Having joined the Friends of Kings Wood last year, I’ve since made great show of being a member of the Tree Huggers. And I’m afraid that I’ve come to the conclusion that I’m rather disappointed: there’s not a weirdie-beardie-tree-hugger to be seen. In fact they all seem to be (like most of humanity, really) a rather decent bunch of people. Having said that, I’ve noticed that over the year, the children of the Friends of Kings Wood have taken to calling each other “Tree Huggers” as a form of insult. I can’t help but wonder where they picked that up from.
Today we went on a Reptile Ramble with the Tree Huggers (I shall continue to call them that!). Having met up, we then drove through miles of tracks through Kings Wood to an obscure corner. Having parked up in the obscure corner we then walked along even more obscure paths to find a wonderfully secluded valley. This was perhaps one of the most beautiful places I’ve ever seen; but the view was marred. There were random bits of corrugated iron here and there, and on closer inspection there were random bits of roofing felt littered about. My immediate reaction was to have a tidy-up, but our guide stopped me.

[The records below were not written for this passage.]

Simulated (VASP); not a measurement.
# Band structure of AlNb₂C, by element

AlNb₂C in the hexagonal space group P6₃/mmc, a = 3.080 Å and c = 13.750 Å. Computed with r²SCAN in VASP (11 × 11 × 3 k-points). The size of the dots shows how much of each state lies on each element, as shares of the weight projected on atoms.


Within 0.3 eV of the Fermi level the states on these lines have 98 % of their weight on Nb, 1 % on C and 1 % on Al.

Our guide was one of the herpetologists from the nearby university, and the corrugated iron and roofing felt were carefully laid out to attract reptiles, and to make it easier to find them. Corrugated iron and roofing felt make warm areas which reptiles like: they formed part of an ongoing survey, and the herpetologists just hated people like me tidying up what looked like litter. Woops!
We were told that four of the UK’s six indigenous species of reptile have been found in this valley, and ten of us spend a couple of hours watching the experts doing their survey. Today we only saw two reptile species: a common lizard that was too fast to be photographed, and about a dozen slow worms. Personally I was hoping that we’d see a snake, but then I would, wouldn’t I?
Our resident expert really brought the subject to life: he was keen and enthusiastic. Amazingly he said that it’s not unusual to find reptiles under the corrugated iron and roofing felt at any time of year. He’d even found adders under them when there was snow on the ground.
And far from being asked not to go back there unsupervised, we were told we were welcome to have a look-see if ever we were passing. But we were told to be sure to report any reptile sightings back to him. I intend to go back in the autumn when the reptiles will be a bit more sluggish.
Rather than going home we then drove on to the motorhome showroom on the Canterbury road. I’m afraid I’m going off the idea of “tent”: “tent” takes hours of setting up, hours of packing away, and can be cold. “Tin tent” might cost a bit more, but will save time and effort, and will effectively lengthen the camping season by a couple of months. Weekends at Sumners Ponds and early and late kite festivals become feasible propositions.
The prices of motorhomes ranged from fifteen thousand pounds up to fifty thousand pounds. I quite liked the look of the ones in the twenty to thirty thousand pound price bracket. We got chatting to the salesman (always a bad thing to do) and it transpires that the road tax and insurance on a motorhome is comparable to that on a car (i.e. affordable). The major problem would be the initial outlay of lots of thousands of pounds for the thing in the first place. We said we’d think about it some more, and made our way home.
On the way home we saw a sign for a new Koi shop, so we thought we’d pop in. The car park was by a second hand caravan showground. One of the caravans caught my eye, so we thought we’d have a look. We got chatting with the salesman. It has to be said that this salesman started at a serious disadvantage – he looked just like Dexter from the BBC series “Survivors”. I was honestly scared of him, and I was expecting him to pull out a shotgun at any minute. But the bloke spoke sense.
The sort of motorhome we’ve been looking at will cost about twenty five thousand pounds. Borrowing that amount of money is easy enough, but the repayments would be crippling. We may well inherit that sort of money following the death of parents (to be rather mercenary and heartless), but that money would be far better given to the fruits of my loin for them to get houses. And if we’re camping in a motorhome and we run out of milk, then the entire motorhome has to go shopping.
I can get a second hand caravan for about a tenth of the price of a motorhome, and it wouldn’t cost anything in road tax or insurance. It would have all the mod-cons of a motorhome and the same storage problems and costs. And when camping if we needed to buy anything we could just unhook the car and go off shopping. Admittedly neither of our cars is up to pulling a caravan for any distance, but the ‘er indoors TM –mobile is on its last legs and needs replacing anyway.
I shall think some more about this idea. I’ve asked for advice from friends with caravans and motorhomes. I shall seriously review the situation once the mortgage is paid off in a month or so…
We had a touring caravan for years. I loved it.
ReplyDeleteIt was a second hand one when we got it and not posh or anything. It took us all around the country...right up to the north of Scotland and down to Cornwall. You can buy books (or on the kindle I suppose) which list caravan parks, large & small. I personally like the small places which were cheap to stay and you got to know your neighbours. We would never have been able to visit so many places if we had had to pay for hotels etc. I would still like to travel around with a caravan. Over here they tend to have huge motorhomes which are bigger than our house. I wouldn't like that so much.